By Stuart Collier
I really love the ‘Garden watch’ campaign launched by BBC Spring Watch and really believe that we can make a massive difference on our doorstep. Nature is in desperate need of help, and our own lives not only depend on a healthy environment but are enriched by it.
This is a personal reflection of how I have rewilded my own garden over the last couple of years.
When I bought my house, the long, multi-levelled garden, lined with trees, is what sold it to me, I had always dreamed of living the ‘good life’ and wanted to grow as much food as possible. This is still the case although I’m a sucker for nature and often sacrifice my veg for butterflies, slugs and anything else that wants to eat them. I’m known to go slug picking in the evening, plucking up the little buggers and placing them on sacrificial crops. I can not bear the thought of using any chemicals within the garden, nature does so much better when you garden using natural methods.
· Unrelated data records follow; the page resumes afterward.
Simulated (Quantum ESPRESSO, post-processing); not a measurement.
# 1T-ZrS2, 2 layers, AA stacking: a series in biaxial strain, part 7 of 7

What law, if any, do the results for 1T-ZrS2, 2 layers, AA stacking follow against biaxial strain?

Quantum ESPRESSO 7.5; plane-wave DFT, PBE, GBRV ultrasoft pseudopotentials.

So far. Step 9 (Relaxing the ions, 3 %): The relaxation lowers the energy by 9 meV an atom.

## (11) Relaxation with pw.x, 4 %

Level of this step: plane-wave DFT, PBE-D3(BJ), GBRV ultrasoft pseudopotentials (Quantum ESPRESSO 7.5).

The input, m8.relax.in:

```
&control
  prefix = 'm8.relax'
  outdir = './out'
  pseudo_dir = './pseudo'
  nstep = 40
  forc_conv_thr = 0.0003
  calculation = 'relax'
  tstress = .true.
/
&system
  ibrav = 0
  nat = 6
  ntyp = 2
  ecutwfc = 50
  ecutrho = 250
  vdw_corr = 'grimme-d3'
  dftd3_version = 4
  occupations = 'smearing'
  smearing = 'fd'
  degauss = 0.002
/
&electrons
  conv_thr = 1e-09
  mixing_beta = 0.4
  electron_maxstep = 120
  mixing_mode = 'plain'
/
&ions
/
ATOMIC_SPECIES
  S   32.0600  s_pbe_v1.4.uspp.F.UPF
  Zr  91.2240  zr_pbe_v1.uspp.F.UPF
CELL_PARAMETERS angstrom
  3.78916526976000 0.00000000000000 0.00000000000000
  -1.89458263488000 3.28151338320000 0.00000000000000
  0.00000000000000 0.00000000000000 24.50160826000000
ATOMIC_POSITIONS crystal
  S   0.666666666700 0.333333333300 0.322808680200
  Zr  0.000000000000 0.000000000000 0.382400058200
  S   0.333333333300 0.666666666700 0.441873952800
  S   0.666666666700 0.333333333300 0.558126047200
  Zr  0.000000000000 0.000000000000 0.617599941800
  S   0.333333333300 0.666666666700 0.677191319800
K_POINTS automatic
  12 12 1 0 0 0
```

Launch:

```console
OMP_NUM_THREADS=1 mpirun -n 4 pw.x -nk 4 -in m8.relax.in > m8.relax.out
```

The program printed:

So what I have done so far? Upon the first inspections of my garden, I was blessed to find a wealth of crickets within the un-mowed lawn. Now the lawn defiantly needed tidying up but I did not want to lose the majestic sound of crickets at dusk, the solution was easy, I simply left rough areas and wild borders. Within a week or two I stumbled across one of my favourite British species, the slow worm! Wow, what a treat! I would now build my garden that had these lizards at its heart. I created a compost area which would be left for wildlife, I also sporadically placed squares of roofing felt around the garden to provide basking areas for the lizards. On the last count, I found twelve individuals, these are the ones that I can see, I know there will be many more!
Bird baths, feeders and bug hotels came next, all easy to source, with pretty much instant rewards! I find something new every time I visit my garden, I embrace my inner geek and become garden detective.
Bats, Bats, Bats! Whilst sat on my turf sofa (you should make one, being close to the earth is good for the soul), it is a pleasure to watch the bats foraging above, the next step was to install a bat box, it remains vacant at the moment, but I remain confident that one day I’ll have bats roosting above my garden. The turf sofa is also a favourite spot in the morning, where I can be found drinking a peppermint tea whilst listening to the dawn chorus.
So what’s next? Well, its something I regret not doing sooner (I can only imagine the encounters I have missed out), build a pond. Ponds are essential ecosystems and globally amphibians are at serious risk of extinction, we must give them all the help they can get. The pond will not be too big but will be surrounded by wildflowers and suitable hiding places, a few metres away will be the managed area of nettles and brambles (I kept these because they attract all sorts of life). My heart would simply melt if I attracted amphibians.
I would love to know what other people are doing to rewild their gardens, what tips can you share?